I spent the next five minutes attempting to put on my super complicated seamless coverup and walked my daiquiri buzzed butt up to the hut (one car, two car, red car, blue car). first challenge: trying to tell the non-english speaking hostess your room number. second challenge: trying to convince said hostess (without creating an american scene) that yes, I was indeed dining alone. you guys, she literally stared at me like I ordered a virgin margarita on a tequila boat cruise. maybe she thought I was volunteering myself for sex slavery. not sure. she seats me at the two-top table nearest the exit -- easier for criminals to grab me, I'm sure -- and of course I'm facing two studly men because that's my life. what more does a man want than to watch a short girl in a weird science experiment looking beach coverup wipe guacamole off her face? I popped my shades on and pretended like I wasn't staring directly at them. juan comes over and tries in his best english to take my order -- I tell you, those mexicans are such cute little nugs and I love them all for trying so hard to speak english, especially since my vocabulary doesn't extend past 'gracias' -- I proceed to order a cheese quesadilla. they said no. what? wasn't I in mexico? the land of the quesadilla. let me tell you, I did not have one facking quesadilla the entire seven days. not a one. and when I did ask, they just shook their head no. I don't know if I'll ever recover. I did, however, discover the fish taco so it wasn't a total loss.

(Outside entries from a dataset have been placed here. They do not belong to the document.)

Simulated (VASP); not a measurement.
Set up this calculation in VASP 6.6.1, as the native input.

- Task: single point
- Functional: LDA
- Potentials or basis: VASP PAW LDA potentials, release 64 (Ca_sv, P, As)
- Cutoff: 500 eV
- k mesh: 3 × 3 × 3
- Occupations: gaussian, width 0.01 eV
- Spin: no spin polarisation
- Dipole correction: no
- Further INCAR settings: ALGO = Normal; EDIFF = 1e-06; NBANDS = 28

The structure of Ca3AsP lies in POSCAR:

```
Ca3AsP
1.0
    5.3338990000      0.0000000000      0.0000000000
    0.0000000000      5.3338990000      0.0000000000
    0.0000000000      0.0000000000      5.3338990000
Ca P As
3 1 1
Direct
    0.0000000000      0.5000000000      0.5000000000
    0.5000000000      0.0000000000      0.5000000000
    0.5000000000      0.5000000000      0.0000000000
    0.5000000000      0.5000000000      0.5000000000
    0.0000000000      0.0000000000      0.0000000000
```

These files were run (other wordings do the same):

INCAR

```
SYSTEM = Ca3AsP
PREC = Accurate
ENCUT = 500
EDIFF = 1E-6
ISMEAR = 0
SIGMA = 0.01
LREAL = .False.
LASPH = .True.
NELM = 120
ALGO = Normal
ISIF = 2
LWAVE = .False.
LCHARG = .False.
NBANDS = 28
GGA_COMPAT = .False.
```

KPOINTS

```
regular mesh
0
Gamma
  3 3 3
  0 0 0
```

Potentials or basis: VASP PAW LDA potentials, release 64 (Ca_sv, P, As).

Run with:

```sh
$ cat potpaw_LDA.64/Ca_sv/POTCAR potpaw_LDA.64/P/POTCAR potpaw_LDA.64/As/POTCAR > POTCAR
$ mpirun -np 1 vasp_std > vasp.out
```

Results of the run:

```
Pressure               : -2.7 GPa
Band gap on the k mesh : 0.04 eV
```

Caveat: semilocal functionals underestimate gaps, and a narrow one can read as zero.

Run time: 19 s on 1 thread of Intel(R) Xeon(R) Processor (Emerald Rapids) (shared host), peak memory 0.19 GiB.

all in all, the dining experience was a grand 45ish minutes and I didn't hate it. I mean there's not really much to hate when you're sitting in 85 degrees looking out over hot men, er I mean the ocean. while I do consider it to be a brave activity -- if you asked me a year ago if I would have done it I would have punched you in the face (probably nothing that aggressive actually, maybe just would have called you a four letter word) -- I can't help but feel that maybe I cheated a bit. I don't think judging or even paying attention to other people while on vacation is a thing. at least for other people it's not, my family is a totally different story. not that this little solo adventure is about being judged by any means, but that is my crippling fear which is what lead to me starting this whole shebang. I was nervous about going to lunch alone (it seems very official and serious) but it really wasn't all that bad. I liked the alone time and I liked being able to quietly take in the view. I do think I will do lunch round two, american edition, though.

things I learned:
1) the guacamole in riviera maya tastes like a whiskey hangover feels. not my favorite.
2) it is possible for a woman to literally cough up a lung and still be alive enough to eat her fatkids.com nachos. I saw it happen.
3) banana daiquiri's are better in the morning when fresh bananas are still a thing. you're welcome for the tip.
4) europeans love mexico and europeans love to wear speedos. europeans also love to let their children run around like a bunch of feral cats.
5) mexicans don't really sweat. I was sweating like honey boo boo's mom in a sauna and they were all cool as a cucumber. one of life's many great mysteries.

banana daiquiri cheers, all y'all!



I wasn't able to take any photos of my quesadilla-less lunch due to the fact that my phone had zero wifi the entire week. I was so upset with that little piece of shit that I threw it in the bottom of my bag and didn't pull it back out until I was safely back in my homeland. i.e. the exact minute that bird touched down in detroit.